Step 2: Hungarian Algorithm Assignment

The Hungarian algorithm finds the optimal assignment that maximizes total similarity:

  • GT[0] → Pred[0]: 0.860 ✅ Good Match
  • GT[1] → Pred[1]: 0.572 ❌ Poor Match
  • GT[2] → Pred[2]: 0.124 ❌ Poor Match

Step 3: Threshold-Gated Classification

Pair Similarity Classification Nested Field Analysis
GT[0] → Pred[0] 0.860 ≥ 0.8 TP Generate nested metrics
GT[1] → Pred[1] 0.572 < 0.8 FD Skip (atomic treatment)
GT[2] → Pred[2] 0.124 < 0.8 FD Skip (atomic treatment)

Expected Result Structure

Object-Level Metrics (List Level)

"transactions": {
    "overall": {
        "tp": 1,  # GT[0] → Pred[0] good match
        "fd": 2,  # GT[1] → Pred[1] AND GT[2] → Pred[2] poor matches  
        "fa": 0,  # No unmatched preds (equal length lists)
        "fn": 0,  # No unmatched GTs (equal length lists)
        "fp": 2   # fd + fa = 2 + 0
    },
    "fields": {
        # Only nested metrics for the TP pair (GT[0] → Pred[0])
        "transaction_id": {"tp": 1, "fa": 0, "fd": 0, "fn": 0},
        "description": {"tp": 1, "fa": 0, "fd": 0, "fn": 0}, 
        "amount": {"tp": 1, "fa": 0, "fd": 0, "fn": 0}
    },
    "non_matches": [
        {
            "type": "FD",
            "gt_object": "Transaction(TXN-002, Grocery store, $127.43)",
            "pred_object": "Transaction(TXN-002, Online purchase, $89.99)",
            "similarity": 0.572
        },
        {
            "type": "FD",
            "gt_object": "Transaction(TXN-003, Gas station, $45.67)",
            "pred_object": "Transaction(TXN-004, Restaurant, $23.45)",
            "similarity": 0.124
        }
    ]
}

✅ Current Implementation Status

Implementation Validation Results

Actual Test Results (Equal Length Lists):

TEST CASE 1: Equal Length Lists (3x3)
Actual Metrics: TP=1, FD=2, FN=0, FA=0
Expected Metrics: TP=1, FD=2, FN=0, FA=0
✅ PASS: Metrics match corrected expected behavior

TEST CASE 2: GT Longer (4x2)
Actual Metrics: TP=1, FD=1, FN=2, FA=0
Expected Metrics: TP=1, FD=1, FN=2, FA=0
✅ PASS

TEST CASE 3: Pred Longer (2x4)
Actual Metrics: TP=1, FD=1, FN=0, FA=2
Expected Metrics: TP=1, FD=1, FN=0, FA=2
✅ PASS

TEST CASE 4: All Above Threshold (3x3)
Actual Metrics: TP=3, FD=0, FN=0, FA=0
Expected Metrics: TP=3, FD=0, FN=0, FA=0
✅ PASS

Key Findings

  1. ✅ Equal Length Behavior: When GT and Pred lists have equal length, Hungarian algorithm pairs everyone up, resulting in only TP/FD classifications (no FN/FA)

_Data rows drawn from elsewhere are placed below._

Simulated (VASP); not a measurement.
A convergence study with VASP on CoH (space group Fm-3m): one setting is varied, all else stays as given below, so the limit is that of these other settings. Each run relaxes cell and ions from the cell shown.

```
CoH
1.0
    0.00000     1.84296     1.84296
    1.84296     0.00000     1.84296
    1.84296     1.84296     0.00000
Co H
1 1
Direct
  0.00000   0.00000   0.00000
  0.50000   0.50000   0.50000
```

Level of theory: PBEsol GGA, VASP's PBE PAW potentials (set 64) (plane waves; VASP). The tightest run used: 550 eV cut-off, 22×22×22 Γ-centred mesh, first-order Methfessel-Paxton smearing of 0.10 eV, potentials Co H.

  2. ✅ Below-Threshold Treatment: Both similarity scores of 0.572 and 0.124 are correctly treated the same way as FD since both are below the 0.8 threshold

  3. ✅ Length Mismatch Behavior: Only when lists have uneven lengths do we see FN (unmatched GT items) or FA (unmatched Pred items)

  4. ✅ Threshold Gating: The implementation correctly uses the match_threshold = 0.8 to determine TP vs FD classification

Conclusion

The implementation is already correct and matches the expected behavior described in this document. The key insight was understanding that:

  • Equal length lists → Only TP/FD possible (Hungarian pairs everyone)
  • Uneven length lists → FN/FA occur for unpaired items
  • Below threshold → All treated as FD regardless of specific similarity value

Implementation Plan

Phase 1: Create Extraction Baseline Tests ✅

  • Document current behavior with concrete examples
  • Create test cases that capture existing Hungarian matching patterns
  • Establish bit-for-bit compatibility baseline

Phase 2: Extract Hungarian Logic to Dedicated Class

  • Create StructuredListComparator class
  • Move ~500 lines from StructuredModel to dedicated class:
  • _compare_struct_list_with_scores()
  • _calculate_nested_field_metrics()
  • _calculate_object_level_metrics()
  • _calculate_struct_list_similarity()
  • _handle_struct_list_empty_cases()
  • Update StructuredModel._dispatch_field_comparison() to delegate

Phase 3: Fix Threshold Logic

  • Correct threshold source in extracted class
  • Implement proper threshold-gated recursion
  • Update object-level vs field-level metric separation

Phase 4: Integration Testing

  • Verify Phase 1 baseline tests still pass
  • Test with different match_threshold values
  • Validate nested list scenarios work correctly

Phase 5: Cleanup and Documentation

  • Remove old code from StructuredModel
  • Update documentation with corrected examples
  • Add integration tests for edge cases

Key Architectural Principles

1. Threshold Source Hierarchy

List[StructuredModel] Threshold Resolution:
1. Use StructuredModel.match_threshold (class attribute)
2. Fall back to default 0.7 if not specified  
3. NEVER use ComparableField.threshold from parent list field

2. Metric Separation

Object-Level Metrics: Count objects (TP, FD, FA, FN)
Field-Level Metrics: Count field comparisons within good matches only

3. Recursion Gating

IF object_similarity >= match_threshold:
    classification = TP
    RECURSE into nested field analysis
ELSE:
    classification = FD  
    STOP recursion (treat as atomic)

Testing Strategy

Baseline Compatibility Tests

  • Capture exact current behavior before refactoring
  • Bit-for-bit comparison of confusion matrix output
  • Edge cases: empty lists, single items, all poor matches

Threshold Boundary Tests

  • Objects exactly at threshold (0.8000...)
  • Objects slightly above/below threshold
  • Different model classes with different thresholds

Nested List Scenarios

  • List[List[StructuredModel]] recursive structures
  • Mixed threshold values across nesting levels
  • Performance with large lists

This comprehensive documentation serves as both a specification for the correct behavior and a baseline for testing the upcoming refactor.